Generally considered his masterpiece, City Lights stars Chaplin as his iconic Tramp character. He is certainly at the height of his immense talent. Exercising complete creative control, Chaplin also directed the film, wrote the screenplay, produced it, did the editing, and composed the effective score. Essentially a love story, Chaplin unfolds the tale with some of the most hilarious comedy sequences ever filmed.
Audiences today have little appreciation for the genius of Chaplin. It's on view here in his unparallelled comedic timing and inventive physicality, and through his uncanny ability to evoke deep feelings from the viewer without dialog. Chaplin made this film four years after talkies revolutionized the film industry and altered what audiences came to expect from films. His two great contemporaries, Buster Keaton and Harold Lloyd, had already abandoned silent films, and for all intense and purposes retired with the advent of sound.

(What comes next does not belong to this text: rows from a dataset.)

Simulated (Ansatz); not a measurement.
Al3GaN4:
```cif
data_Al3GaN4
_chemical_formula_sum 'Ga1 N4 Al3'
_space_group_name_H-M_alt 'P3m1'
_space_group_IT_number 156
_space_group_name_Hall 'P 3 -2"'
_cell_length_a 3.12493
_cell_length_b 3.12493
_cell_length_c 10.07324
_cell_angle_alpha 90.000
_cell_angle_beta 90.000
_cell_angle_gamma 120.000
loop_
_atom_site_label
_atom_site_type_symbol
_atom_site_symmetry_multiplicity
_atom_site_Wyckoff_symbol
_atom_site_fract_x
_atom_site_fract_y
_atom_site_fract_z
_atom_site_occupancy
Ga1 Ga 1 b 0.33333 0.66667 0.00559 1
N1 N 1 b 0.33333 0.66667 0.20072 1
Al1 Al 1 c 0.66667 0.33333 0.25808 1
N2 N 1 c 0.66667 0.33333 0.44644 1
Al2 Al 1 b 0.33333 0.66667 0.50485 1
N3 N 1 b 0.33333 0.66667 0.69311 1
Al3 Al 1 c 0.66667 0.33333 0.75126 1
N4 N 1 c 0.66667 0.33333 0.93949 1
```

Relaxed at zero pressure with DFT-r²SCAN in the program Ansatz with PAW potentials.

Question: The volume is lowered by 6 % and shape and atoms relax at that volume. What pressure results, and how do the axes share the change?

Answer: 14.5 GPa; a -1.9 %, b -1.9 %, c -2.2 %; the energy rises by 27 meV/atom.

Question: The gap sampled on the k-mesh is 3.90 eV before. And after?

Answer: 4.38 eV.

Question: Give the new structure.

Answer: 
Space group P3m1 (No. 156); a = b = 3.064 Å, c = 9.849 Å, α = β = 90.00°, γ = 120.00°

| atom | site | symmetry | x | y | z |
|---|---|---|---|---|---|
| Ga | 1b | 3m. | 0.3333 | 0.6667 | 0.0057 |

It was a big risk. After all, the nation was in the midst of the Depression and understandably, audiences were increasingly discerning as to how they spent entertainment dollars. But Chaplin was an immensely confident man. He believed in his ability as an artist able to transcend the age. The result is evident in every scene.
We are introduced to the Tramp in the opening sequence. A mayor is giving a speech before a civic crowd. Chaplin uses a series of unintelligible high-pitched squeaks and sounds to represent the typical bloated political speech. It sounds reminiscent of the noises used for adult speech in 1960's Charlie Brown Peanuts television specials. Someone pulls the cord to lower the canvas cover to unveil a hidden monument. The Tramp is asleep in the arms of one of the figures. The crowd hollers for him to remove himself, and when he tries, his pants get stuck on the sword of another, reclining figure. As the band strikes up the National Anthem, the vagrant removes his hat and places it on his heart.
Several other sight gags will likely draw a chuckle from the viewer: the Tramp stops to admire the figure of a naked woman in a window, stepping on and off a freight elevator in the sidewalk as it alternatively rises and falls to gain better perspective; most of several bottles of champagne end up in his pants; and at a party, he mistakes a man's bald head for a plate of food. One of the best takes place during a sequence with the drunken millionaire as the two friends share dinner at a nightclub. While eating a plate of spaghetti, a curly streamer from the ceiling falls onto Charlie's plate and winds up in his mouth. He chews and chews but can't seem to come to the end of this "noodle."
A long noodle. |
What follows is one of Chaplin's best set pieces, the boxing match. The winner will earn $50. It is choreographed to perfection, with Charlie using the referee as a shield, bouncing in a funny shuffle to keep the man between himself and his opponent. The music Chaplin overlays to the scene works beautifully. Charlie lands several punches, gets the bell cord stuck around his neck, and even vaults off the ropes a few times to catapult himself into the stomach of his foe, but eventually he is knocked unconscious and loses the fight.
Like all great silent films, there is much in a closeup. Chaplin and the other actors amuse the audience with some wonderful expressions of fear, false courage, and disdain. Hank Mann plays the Tramp's ring opponent. Nearly always listed as "uncredited," Mann would have a long film career. Here he is wonderfully dour.
The famous fight scene. |
The final moments are special, and rank with the great emotional endings in all of film. Chaplin demonstrates that he was more than a mere director of film, he was a poet, able to weave pathos and humor together to produce magic. It is several months later. Released from jail, the tramp encounters the girl; with sight restored, she is now the owner of a prosperous flower shop. She takes pity on the strange vagrant and offers him a coin and a flower. Their hands touch, she recognizes the feel of his, and it suddenly dawns on her who is standing before her, her mysterious benefactor, not a rich man but a homeless one.
Virginia Cherill plays the blind flower girl. She is lovely and later married Cary Grant.
Films competing with City Lights that year for audiences included two horror classics: Dracula and Frankenstein; two classic gangster movies: The Public Enemy and Little Caesar; and that year's Best Oscar-winning film and epic Western, Cimarron. Still, City Lights impressively was the fourth highest grossing film.
City Lights was named to the National Film Registry in 1971, the third induction class. It should have been in the inaugural group.